Bushing Lubrication 101

  "There's an old saying, "Oils ain't oils." I reckon you can also apply that to "Lubes ain't lubes," particularly when we're talking about the proper installation of suspension bushings. Now, I think it's a fair bit to say there's been plenty of instances where perhaps the right procedure hasn't been applied to their fitment. Let's have a closer look at it.

Like any good servicing requirement, of course you should clean the components thoroughly. By "thoroughly," I mean thoroughly. If you don't, you risk shortening the lifetime of the component and you even risk transmitting noise up into the cabin and you don't want to do that.

What are some of the key elements to the lubrication of? Well, the first thing you need to do is lubricate the working surfaces. If we grab any typical bush, I always say to people, "Grab it. Understand how it works. Understand where the clamped force is and where the working or mating parts are, so you only lubricate the inside particularly of that type of bush."

If you've got another mating surface, like this bush here, or perhaps even a washer that goes with it, you would lubricate the mating surface. Don't make the fatal flaw that so many do by not putting any lubricant on at all and just jamming it in there. That's no good at all. We sort of see two extremes in our industry, don't we? We see either people put them in dry or too often coat the whole thing in grease, which is also wrong.

You don't want grease on the exterior surfaces of bushes when it's the interior surface that's actually doing the work, so very, very critical. Up here, we see, again, the application of grease on the exterior.

Now, what I really like about the Nolathane product is that's not rubber. If that were rubber, all too often we see coated in rubber grease, so the thing can be compressed and put into situ. Now, that's fine, except it does a couple things, hardens the rubber, because it's being compressed in there, and requires the use of grease where you don't want the grease to be. What grease do you use? Well, you'll find with every Nolathane product that requires it, it will come with a nice little pack of grease.

Now, let me just show you, if I open a little bit of that, get some on my finger, because I want to show you the knurling, that's the right consistency for the application here. If you can see that knurling, which we talked about earlier that holds some of the grease, if I wipe that in there, we're getting close there, you'll see just the right amount of grease in there.

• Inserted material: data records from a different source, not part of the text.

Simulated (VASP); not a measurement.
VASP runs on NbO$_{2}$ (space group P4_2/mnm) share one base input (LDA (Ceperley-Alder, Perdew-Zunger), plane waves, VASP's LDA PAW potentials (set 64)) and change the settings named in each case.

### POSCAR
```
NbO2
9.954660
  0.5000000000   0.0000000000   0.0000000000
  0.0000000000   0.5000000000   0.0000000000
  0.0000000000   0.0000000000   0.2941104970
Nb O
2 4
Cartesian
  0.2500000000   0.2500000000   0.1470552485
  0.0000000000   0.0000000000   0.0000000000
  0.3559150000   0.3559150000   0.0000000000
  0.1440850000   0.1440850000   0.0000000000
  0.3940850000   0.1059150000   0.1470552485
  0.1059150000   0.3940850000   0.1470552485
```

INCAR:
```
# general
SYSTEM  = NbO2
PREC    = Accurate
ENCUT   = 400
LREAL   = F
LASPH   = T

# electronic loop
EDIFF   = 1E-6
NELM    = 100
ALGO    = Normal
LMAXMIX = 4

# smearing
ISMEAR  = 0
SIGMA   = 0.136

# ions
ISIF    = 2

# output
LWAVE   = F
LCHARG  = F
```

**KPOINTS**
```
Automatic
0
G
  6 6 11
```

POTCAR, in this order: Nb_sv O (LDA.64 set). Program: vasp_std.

If I could give you some really good advice right now, it would be do not underestimate the importance of proper fitment of suspension bushings and primarily the lubrication thereof. Just recapping, don't use rubber grease. Nolathane products are not rubber. They don't require it.

When lubricating, lubricate, identify the mating surfaces, the internal working surfaces, the mating washers, if necessary. Don't lubricate the casing and take note of any other instructions that come with your Nolathane component. I'll steer you in the right direction for optimum and ongoing performance.